I think we can at last call the multithreaded spot detector finished. In the last month of her Honors Thesis work, Salika Dunatunga and I labored hard to accelerate the convolution step, and it is working great. This speedup is in addition to the earlier-reported speedup from using multiple threads to parallelize the detection task. The final result is, I have to say, really nice -- we get in the neighborhood of a 20x acceleration in Bisque of the detector phase. What once took 25-30 minutes now takes about one minute.

#### Smarter convolution

Convolution is really central to the spot detector, and accelerating that portion turned out to be relatively complicated. But let me first give some context. Convolution is a fundamental signal-processing operation; in our case, we use it to deliberately blur the image. (Why? Because an appropriate amount of blur makes tiny sprinkles of noise disappear. It hides irrelevant jitter we wish to ignore.) Computationally, convolution is like a number of famous processes (for example, sorting) in that there are dumb and smart ways to do it. The original version of the software was not just single-threaded, it was doing convolution the dumb way -- the most straightforward algorithmic interpretation of the mathematical definition -- and consequently, it was slow. The abovementioned time was mostly spent on convolution.

The first smart way to convolve is to exploit the natural *separability* of the Gaussian blurring operation. For mild, light quantities of blur, this method works great. It doesn't work with all forms of convolution, but it does apply for Gaussian blur. Unfortunately, as the size of the blurring kernel increases (i.e., when you want an even more unfocused result) the computational demands grow quadratically. That's what the blue line in the graph below shows: sigma represents the "heaviness" of the blur. If you want a really heavy blur, it's not the best algorithm (in this graph, up is bad and down is good).

There's another way to perform convolution, and it revolutionized the field of signal processing when it was discovered (or, rediscovered) in 1965 by Cooley and Tukey. It turns out there is a fast way to compute something called the discrete Fourier transform. That was a revolutionary discovery because if you so "transform" an image and a convolutional kernel into their Fourier representations, some very simple (read: *fast*) math yields a signal equal to . . . the transform of the convolved image! Ok, I realize that doesn't sound very exciting, but trust me, it is a big deal. Thus, by a somewhat byzantine-seeming series of operations, one can perform convolution. The tortuous path one must follow means there is extra overhead cost, but for heavy blur it is worth it: fast Fourier transform (FFT) convolution gets more costly with more blur, but the growth rate is smaller than a separable implementation. The orange line in the above graph shows the speed of Fourier-transform-based convolution with different quantities of blur.

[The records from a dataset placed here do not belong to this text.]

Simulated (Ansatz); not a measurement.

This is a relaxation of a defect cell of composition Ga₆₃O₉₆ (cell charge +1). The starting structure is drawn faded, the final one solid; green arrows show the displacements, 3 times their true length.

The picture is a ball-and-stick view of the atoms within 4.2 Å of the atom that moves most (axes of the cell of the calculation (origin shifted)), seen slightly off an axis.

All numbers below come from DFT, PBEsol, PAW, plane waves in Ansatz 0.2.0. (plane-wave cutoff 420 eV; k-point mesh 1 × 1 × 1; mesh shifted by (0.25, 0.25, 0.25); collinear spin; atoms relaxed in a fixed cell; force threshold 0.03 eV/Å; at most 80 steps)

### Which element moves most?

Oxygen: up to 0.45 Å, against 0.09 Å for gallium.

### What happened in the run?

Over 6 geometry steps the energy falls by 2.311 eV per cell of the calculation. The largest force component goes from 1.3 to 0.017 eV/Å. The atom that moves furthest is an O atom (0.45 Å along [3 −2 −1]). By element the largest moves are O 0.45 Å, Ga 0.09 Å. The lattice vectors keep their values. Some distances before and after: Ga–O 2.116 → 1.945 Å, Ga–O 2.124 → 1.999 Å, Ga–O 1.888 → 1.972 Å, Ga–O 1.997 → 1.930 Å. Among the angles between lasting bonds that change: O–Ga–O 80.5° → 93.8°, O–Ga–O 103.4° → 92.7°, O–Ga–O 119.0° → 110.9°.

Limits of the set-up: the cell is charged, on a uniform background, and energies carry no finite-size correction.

As you can see on the above graph, the crossover point between the two methods is around a 24-pixel value for sigma in a Gaussian blur kernel, for our sort of system inputs. *Around twenty-four pixels* -- that is a very useful quantity to know! Because when the user requests a certain amount of blur, now we can select the faster of the two available methods: is it over 24 or not? The graph itself represents a great deal of work by Salika. That 24-pixel threshold depends on a number of factors and reasonable assumptions, and it might need to be revisited one day. Even if it is not exact, anyway, in the neighborhood of 24 pixels it is fair to expect that the two methods are roughly equal-performing, and that's all the empirical evidence we need to choose a good convolution method.

#### Thread-safe FFT convolution

While Salika was investigating the above phenomena, we painfully discovered our FFT convolution code was incompatible with our parallelized code. In other words, the FFT convolver we planned to use was not thread-safe. I've written before about empirically discovering that code is thread-unsafe, and it's always a disappointment. This threatened our grand plan of choosing the best convolution method based on blur-size. I set about seeking an thread-safe alternative. What I found was that the well-known library known as FFTW *does* offer limited re-entrant behavior, but only on its transform methods. None of its support methods! So I wrapped up the support methods in a nice class, figured out a good re-entrant interface for convolution using FFTW, tested it thoroughly, and integrated it into the spot detector. This was a lot of work, but the details aren't so interesting to recount. Anyway, the current revision of the spot detector now supports multi-threading both convolution implementations, which I think is impressive. One nettlesome unanswered question concerns the crossover point: as you might have perceived, the current libFFTW-based convolution is somewhat different from the implementation used to generate the above graph -- but I trust the performance difference is modest.

The multithreaded spot detector also needed a bit of spring cleaning. The source code had just undergone some significant remodeling, and there was the software equivalent of debris scattered here and there for me to tidy up. Another analogy would be that of a book editor. The manuscript was finished, but some paragraphs were too long, some didn't make perfect sense anymore in the context of other changes, and so on. For the past few days I've been identifying trouble-spots: places where the program could fall into an infinite loop (threads are tricky this way), clunky blocks of logic to be streamlined, gaps where potential error codes could go unnoticed -- cracks in the hull, you might say. I think the program is much more water-tight and seaworthy than it was a month ago. I've been testing it continuously while making changes, of course, and it seems ready to be tried out in production.